By Father Guillermo Trevino
A few days before Mother’s Day, I received a text from Father Antonio Dittmer, pastor of St. Mary Parish in Moline, Illinois, the parish where I grew up. I made my first Communion, received the sacrament of confirmation and even celebrated my first Mass as a priest at the church. The text message asked if I could celebrate Mass on Sunday, May 8, at 6:30 p.m. so the pastor could see his mother and I could celebrate Mass with my mother and family present.
I said, “Yes!” because my mother could get the best gift that I could give her, a Mass in her home parish with her son the priest present. It was an interesting day for sure. I had posted an invitation on my Facebook page inviting Quad-City friends to attend the Mass if they wanted to see my mother and me. A few even showed up. Carlos and Mary Calderon, a recently married couple from Bettendorf who were parishioners of mine at the former St. Mary Parish in Davenport, were present. They had gotten married at St. Joseph Church in West Liberty, where I am pastor now, just so I could do the wedding.

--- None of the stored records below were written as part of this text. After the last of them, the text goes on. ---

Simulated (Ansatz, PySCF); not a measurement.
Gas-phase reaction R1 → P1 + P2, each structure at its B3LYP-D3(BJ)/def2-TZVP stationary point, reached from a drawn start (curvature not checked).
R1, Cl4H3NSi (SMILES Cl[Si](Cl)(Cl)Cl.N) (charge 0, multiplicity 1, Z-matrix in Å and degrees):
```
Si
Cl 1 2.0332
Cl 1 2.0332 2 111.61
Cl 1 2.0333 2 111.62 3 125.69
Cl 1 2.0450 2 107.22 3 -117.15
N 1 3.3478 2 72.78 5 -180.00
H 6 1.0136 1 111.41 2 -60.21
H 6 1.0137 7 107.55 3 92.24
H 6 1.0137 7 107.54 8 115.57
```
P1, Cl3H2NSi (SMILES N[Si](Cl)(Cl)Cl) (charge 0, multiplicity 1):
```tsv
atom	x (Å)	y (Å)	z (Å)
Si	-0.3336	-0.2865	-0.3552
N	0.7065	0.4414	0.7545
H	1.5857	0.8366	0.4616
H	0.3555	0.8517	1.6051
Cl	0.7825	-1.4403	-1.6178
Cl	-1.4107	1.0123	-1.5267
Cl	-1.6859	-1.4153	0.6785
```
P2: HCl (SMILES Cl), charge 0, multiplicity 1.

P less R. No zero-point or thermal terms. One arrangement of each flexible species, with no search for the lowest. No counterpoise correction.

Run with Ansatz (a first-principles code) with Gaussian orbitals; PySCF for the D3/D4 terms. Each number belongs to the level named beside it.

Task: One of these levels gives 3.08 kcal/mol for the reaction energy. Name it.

My old boss from my newspaper days at Hola America, Tar Macias, also was present. The mother and sister of a friend of mine growing up, Nick Miller, who was a classmate in religious education, also showed up. Former youth minister of parishes where I served, Mary Ellen Pfeiffer, and her family attended.
With the arrival of these unexpected visitors at St. Mary in Moline, the parish sacristan shared a concern. “Father, I am sorry but with the Roe v. Wade news, we were told to keep an eye on any suspicious activity and there’s a bunch of people who may be here to protest!” I smiled and said, “Let me take a look at these protestors.” After I saw the “protestors,” I told the sacristan that these people are crazy to be here but they are here for me. The sacristan apologized but said he had to follow directions.
This brings me to my point: parishes get visitors all the time. Even protestors need to see the love of Christ in us. While we may disagree with protestors, nothing helps more than seeing someone who cares about you. I shared this story at the parishes where I am pastor (St. Joseph parishes in Columbus Junction and West Liberty) the weekend of May 14-15.
After the 5:30 p.m. Mass at St. Joseph-West Liberty, a woman told me she felt welcomed by the message I shared. She said she was driving to Massachusetts and was going to spend the night in West Liberty. On the other hand, nothing hurts more than for a group of people coming to worship to be seen as a threat. I remember celebrating my first Mass as a priest with many of my friends, some not Catholic, some not Spanish-speaking, in attendance. People were worried, and asked, “Will it be bilingual?” I was also asked, “Will the Mass be in Spanish?” I responded, “I sure hope so, this is the Mass that I grew up with and I am the priest celebrating it!”
Nothing is more damaging than our fears. Let’s try to welcome the strangers among us, whoever they may be.
(Father Guillermo Treviño is pastor of St. Joseph parishes in Columbus Junction and West Liberty.)